Faraday to Christian Friedrich Schoenbein   2 June 1852

Royal Institution | 2 June 1852

My dear friend

Though very stupid & weary yet I write, chiefly for the purpose of thanking you for your last very kind letter1 - it was quite a refresher and did me good. I wish more had such power, then I should think I might be of some little use amongst my friends by cheering them up.

Your paper in the Chirurgical Transactions2. I think I asked you what I should do with some copies that were printed off3[.] However I forget whether you told me any thing about them - and I find by enquiring that Dr. Bence Jones has sent them to you by a friend that hoped to see Basle perhaps you have them already[.]

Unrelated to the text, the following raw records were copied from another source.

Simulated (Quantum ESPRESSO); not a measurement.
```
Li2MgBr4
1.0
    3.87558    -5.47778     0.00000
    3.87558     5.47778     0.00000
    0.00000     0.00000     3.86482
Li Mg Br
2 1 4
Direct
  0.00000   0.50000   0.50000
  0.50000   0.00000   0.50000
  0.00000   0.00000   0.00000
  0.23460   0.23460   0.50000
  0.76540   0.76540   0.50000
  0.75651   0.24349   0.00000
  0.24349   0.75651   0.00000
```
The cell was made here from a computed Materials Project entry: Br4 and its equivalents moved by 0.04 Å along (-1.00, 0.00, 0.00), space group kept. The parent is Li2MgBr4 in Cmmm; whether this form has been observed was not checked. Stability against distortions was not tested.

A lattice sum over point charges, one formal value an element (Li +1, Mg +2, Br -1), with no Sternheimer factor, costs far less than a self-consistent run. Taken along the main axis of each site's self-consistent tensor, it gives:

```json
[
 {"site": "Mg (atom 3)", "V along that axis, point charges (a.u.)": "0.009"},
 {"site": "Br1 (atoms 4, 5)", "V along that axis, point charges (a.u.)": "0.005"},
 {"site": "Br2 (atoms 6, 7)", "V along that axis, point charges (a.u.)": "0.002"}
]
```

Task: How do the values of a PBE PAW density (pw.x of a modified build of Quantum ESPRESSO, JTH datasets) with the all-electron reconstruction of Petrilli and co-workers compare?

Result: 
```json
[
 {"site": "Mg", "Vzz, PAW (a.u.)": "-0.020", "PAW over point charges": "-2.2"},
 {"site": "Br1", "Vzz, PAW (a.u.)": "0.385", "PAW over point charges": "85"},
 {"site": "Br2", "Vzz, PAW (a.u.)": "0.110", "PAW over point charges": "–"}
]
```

Presently you will have three papers of mine all at once. Two from the Phil Trans4 & one from the Phil Mag5. They all relate to one subject i.e the lines of magnetic force.

Every now & then I stir my audience by talking about your Ozone6 - and then there are many enquiries[.] I wish we had a good general English account of it both as to its preparation actions and history[.] An acquaintance of mine the Revd Mr. Sidney7 is busy putting slips from your ozonmeter which I have supplied him with through the cleft stems of vegetable & says he procures many effects just like those of ozone. In such cases however there is a great deal to eliminate as due to other actions of the ozonometrical strip & the juices before he will have his subject clear[.] Still experimentation is always useful[.]

What are your mysterious results - or what the results of your mysterious friend. Have you made gold - or iron rather for it is a more useful metal[.] Or have you condensed oxygen. I wish you could tell me what liquid or solid oxygen is like. I have often tried to coerce it & long to know[.]

With kindest remembrances to Mrs. Schoenbein

I am My dear Schoenbein | Your lazy friend | M. Faraday


Address: Professor Schoenbein | &c &c &c | University | Bâle | on the Rhine

Schoenbein (1851b).
Faraday (1852b, c), ERE28 and 29.
Faraday (1852d), [ERE29a].
Faraday’s first lecture, on 24 April 1852, in his course of six lectures on the non-metallic elements was on oxygen and hydrogen. See RI MS GB 2: 72 and also Faraday (1853b), 104-11.
Edwin Sidney (d.1872, age 74, B6). Rector of Little Cornard, 1847-1872 and lecturer at the Royal Institution and elsewhere.

Bibliography

FARADAY, Michael (1852d): “On the Physical Character of the Lines of Magnetic Force”, Phil. Mag., 3: 401-28.

FARADAY, Michael (1853b): The Subject Matter of a Course of Six Lectures on the Non-Metallic Elements, London.

SCHOENBEIN, Christian Friedrich (1851b): “On some secondary physiological effects produced by atmospheric electricity”, Trans. Med. Chir. Soc., 34: 205-220.